Consulting and services company Deloitte is working with manufacturing clients on generative AI (Gen AI) applications. Pilot projects are in infancy stages, but private large language models are showing the potential to draw insights from very large data sets. Industry is exploring its many opportunities with companies like Deloitte, where Tim Gaus, principal and smart manufacturing lead, helps manufacturers in the field and at its Smart Factory research facility in Wichita, KS. For more about the Smart Factory and current Gen AI application, read this article.
Gaus sees the most potential for Gen AI in its ability to index information that we’ve always had access to, but stored in a way that’s much easier to interact with. For example, Gaus predicts that in the near future, Gen AI will conduct the safety briefing on the plant floor, monitor quality defects in production, and provide a guided interaction to determine root causes of problems for operators. “I wouldn’t say we’re fully to where we want to be, but it’s an active area of innovation and investment for us right now,” Gaus says.
The secret to scaling AI
The ability to take solutions from one spot in the operation to another, while keeping implementation costs low, will help AI solutions scale, with the right core underlying data model, Gaus says.
“Foundational to AI is the availability of data, and very often the highest value and highest ROI solutions occur at the intersection of functional areas (for example, direct material quality connected to manufacturing efficiency). Thus, the rise of AI is driving the cleansing and alignment of data across organizational functions to enable richer and higher value insights,” Gaus adds. “In the past, those data domains and the accountability for outcomes have often existed within that individual function, but with the growth of AI it’s become critical to break down those organizational and data barriers.”
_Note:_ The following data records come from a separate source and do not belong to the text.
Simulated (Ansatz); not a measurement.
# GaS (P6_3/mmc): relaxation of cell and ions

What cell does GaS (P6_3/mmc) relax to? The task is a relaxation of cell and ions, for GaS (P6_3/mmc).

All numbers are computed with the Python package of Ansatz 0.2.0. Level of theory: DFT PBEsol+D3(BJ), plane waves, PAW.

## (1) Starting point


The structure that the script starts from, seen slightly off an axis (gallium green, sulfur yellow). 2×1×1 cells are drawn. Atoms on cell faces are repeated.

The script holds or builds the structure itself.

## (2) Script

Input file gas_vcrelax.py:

The use of AI is prevalent across the manufacturing supply chain, not just end users, Gaus says. Equipment and software developers, system integrators, raw material producers, and logistics delivering materials and end products and more are all using AI and machine learning to enhance decision-making processes.
“I think about this connection spanning the full value chain from product design through to end customers and consumers. The power of AI increases the collaborative application of insights that flow from a connected digital thread. The list above captures the folks with direct connection to the physical product. But in this case, the initial design and then subsequent updates to the product, the ability to forecast the demand for that product, and ongoing service, if applicable, of that product when in the field would be part of that connected value chain,” Gaus says.
This type of system also needs the right controls and security, but Gaus says, it presents an interesting operations model shift with innovative uses of AI. “I personally believe it's going to start to break down some of the previously strong silos that have sat between manufacturing and a broader end to end supply chain, because we're not constrained on where we're consuming information from and also not restricted and who has access to that information,” he adds.
It's difficult to predict how quickly Gen AI will become manufacturing’s true partner, but Deloitte has multiple clients with pilot projects in place. “The adoption curve will be defined more by how quickly manufacturers can drive a direct ROI on the investments,” Gaus says.
Risks for manufacturers: gaining trust and ROI
Gen AI applications in manufacturing do not come without some risk, as the large language models that power these applications are entirely dependent on the information provided to guide their models. “What is an expert? becomes very important,” Gaus says.
Private companies are typically using smaller large language models that are not manufacturing specific; that knowledge comes entirely from the information that’s loaded in for contextualization. “They are getting their own private access to develop large language models, which are just smaller in size, but really quite fit for purpose for all the use cases that we currently see today,” he adds.
The use of large language models can be expensive, but manufacturers will likely not be building from scratch, so capex can be minimized. “Energy and money can be put where the ROI can be directly measured. The analogy of cloud consumption costs would be very applicable for how to think about Gen AI, where clients will have a ‘per transaction’ cost, rather than comparison against tradition capital investment,” he adds.
A big deterrent for AI in manufacturing is the trust factor. “One of the big downfalls of pure AI is explain-ability,” Gaus says. “People don’t have confidence because it’s a quote/unquote black box, and so they don’t want to trust the outcomes.”
However, Gen AI in combination with the AI analytics gives users access to a level of interrogation that is more human-like, which can help users better understand and trust the technology. Gen AI will be able to explain and answer questions for users, who can probe and question further. “I think it demystifies what AI has been doing all along,” Gaus says. “I think we’re solving very human things using very advanced techniques.”
Many Deloitte clients also have yet to fully figure out the true value proposition versus the cool factor, Gaus says. “I firmly believe there’s a very strong value proposition, but there’s also a cost for this and finding that balance is going to be really important” for plants.